By John A. Huffman Jr.
Senior Pastor of St. Andrews Presbyterian Church in Newport Beach, CA.
The one who models this the best is Jesus. Just stop and think of how secure He was. Granted, He was the perfect God-Man, but part of the miracle of the incarnation was that He experienced everything you and I experience without letting it destroy Him. He was despised and rejected, laughed at, scorned, betrayed, beaten, spit upon, and crucified. In a way, He took Himself very seriously. In another way, He did not take himself so seriously as to fall into Satan’s trap. He responded to the temptation to take Himself too seriously in human terms by quoting Scripture and defeating Satan’s power over Him.
I remember receiving Jesus Christ as my Savior as a 5-year-old. That was a very important time for me. Don’t ever minimize decisions our children can make for Jesus Christ at an early age.
At age 14, I came to the point where I was willing to surrender my life to the Lordship of Jesus Christ, realizing that not only was I privileged to have Jesus Christ as my Savior, but also as the Person in charge of my daily life.
It wasn’t until my senior year in college, as a 22-year-old, that I discovered that which went beyond the individualistic in the Christian faith. Dr. Richard C. Halverson came to my college for a spiritual emphasis week. He challenged us as young people to get into a covenant group and never to be without peer group accountability in any point in our life.
Covenant groups have been very important to me in the churches I’ve been privileged to serve. I was in a covenant group at Princeton Seminary. I’ve been in one in each of the churches I’ve served—Tulsa, Oklahoma; Key Biscayne, Florida, Pittsburgh, Pennsylvania; and here. I’ve found in a covenant group relationship of peers that I’m forced to be honest, not allowed to take myself too seriously. In fact, I’ve gotten to the point that I can even begin to laugh at myself and my idiosyncrasies. Everybody knows I have them. Some of them I’ve worked to change. Some of them I’m afraid I’m just sort of stuck with. Frankly, it’s quite liberating not to take myself too seriously.
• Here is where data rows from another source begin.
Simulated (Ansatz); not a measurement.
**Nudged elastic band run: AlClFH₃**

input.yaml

I had a most significant phone conversation the other night. One of my dear friends, who also has been a pastor, is a decade older than myself. I hadn’t been with him for several years. He had stopped by the church here hoping to see me a few weeks ago, and I was not in, so I gave him a phone call. During that call, talking to him and his wife, he broke through with one of the most amazing statements. He said he was experiencing some early dementia and would appreciate my prayers that he would be able to handle it wisely. He described, also, some debilitating hearing loss and some difficulty in driving. My instinctual reaction was, here’s a real man—a high achiever in life, yes, but one who is self-aware, not taking himself so seriously that he’s trying to cover up his humanity. What a privilege we have to be accountable to each other, to be able to chuckle at the changes of life we experience, and not to take our self too seriously.